[PATCH] Fix WAIT FOR LSN standby_write/standby_flush for archive recovery cases

Started by SATYANARAYANA NARLAPURAM2 days ago3 messageshackers
Jump to latest
#1SATYANARAYANA NARLAPURAM
satyanarlapuram@gmail.com

Hi Alexnader, Hackers,

GetCurrentLSNForWaitType() for WAIT_LSN_TYPE_STANDBY_WRITE and
WAIT_LSN_TYPE_STANDBY_FLUSH previously relied on the WAL receiver's
tracked write/flush positions (GetWalRcvWriteRecPtr/GetWalRcvFlushRecPtr).
There are two scenarios where WAIT FOR LSN queries can be stalled though
replay is making progress. Breaking it down to two to give clarity on
setups but
the underlying problem is the same.

There are two scenarios here:

(1). When the standby is disconnected from the primary and switched to WAL
archive mode, it continues to be in that mode until no more WAL is
available to replay
and then switch to streaming mode. Until then WAIT FOR LSN calls get stuck
on the
standby though replay catches up beyond the stale WAL receiver position.
Switching
XLog source from archive to streaming is separately tracked in [1]/messages/by-id/CAHg+QDdLmfpS0n0U3U+e+dw7X7jjEOsJJ0aLEsrtxs-tUyf5Ag@mail.gmail.com.
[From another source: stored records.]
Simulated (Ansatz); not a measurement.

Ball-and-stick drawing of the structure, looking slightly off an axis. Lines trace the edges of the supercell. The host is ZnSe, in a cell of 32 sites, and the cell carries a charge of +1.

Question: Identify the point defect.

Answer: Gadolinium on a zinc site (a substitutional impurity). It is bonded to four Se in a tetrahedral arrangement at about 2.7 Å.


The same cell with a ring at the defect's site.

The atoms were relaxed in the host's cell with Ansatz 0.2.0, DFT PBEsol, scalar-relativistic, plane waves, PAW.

(2). In the case of Archive recovery, no WAL receiver process exists, so
these
functions return InvalidXLogRecPtr (0/0). WAIT FOR LSN with standby_flush or
standby_write modes would always time out, even for WAL that has been
fully replayed.

Fix by falling back to the replay LSN (GetXLogReplayRecPtr) when the WAL
receiver position is invalid or behind replay. This is correct because any
WAL that has been replayed has necessarily already been written and flushed
to disk. Attached the repro test case.

[1]: /messages/by-id/CAHg+QDdLmfpS0n0U3U+e+dw7X7jjEOsJJ0aLEsrtxs-tUyf5Ag@mail.gmail.com
/messages/by-id/CAHg+QDdLmfpS0n0U3U+e+dw7X7jjEOsJJ0aLEsrtxs-tUyf5Ag@mail.gmail.com

Thanks,
Satya

Attachments:

0001-Fix-WAIT-FOR-LSN-standby_write-standby_flush-for-arc.patchapplication/octet-stream; name=0001-Fix-WAIT-FOR-LSN-standby_write-standby_flush-for-arc.patchDownload+27-4
0001-Add-TAP-test-for-WAIT-FOR-LSN-during-archive-recover.patchapplication/octet-stream; name=0001-Add-TAP-test-for-WAIT-FOR-LSN-during-archive-recover.patchDownload+169-1
#2Alexander Korotkov
aekorotkov@gmail.com
In reply to: SATYANARAYANA NARLAPURAM (#1)
Re: [PATCH] Fix WAIT FOR LSN standby_write/standby_flush for archive recovery cases

Hi, Satyanarayana!

On Wed, Apr 15, 2026 at 9:44 AM SATYANARAYANA NARLAPURAM
<satyanarlapuram@gmail.com> wrote:

GetCurrentLSNForWaitType() for WAIT_LSN_TYPE_STANDBY_WRITE and
WAIT_LSN_TYPE_STANDBY_FLUSH previously relied on the WAL receiver's
tracked write/flush positions (GetWalRcvWriteRecPtr/GetWalRcvFlushRecPtr).
There are two scenarios where WAIT FOR LSN queries can be stalled though
replay is making progress. Breaking it down to two to give clarity on setups but
the underlying problem is the same.

There are two scenarios here:

(1). When the standby is disconnected from the primary and switched to WAL
archive mode, it continues to be in that mode until no more WAL is available to replay
and then switch to streaming mode. Until then WAIT FOR LSN calls get stuck on the
standby though replay catches up beyond the stale WAL receiver position. Switching
XLog source from archive to streaming is separately tracked in [1].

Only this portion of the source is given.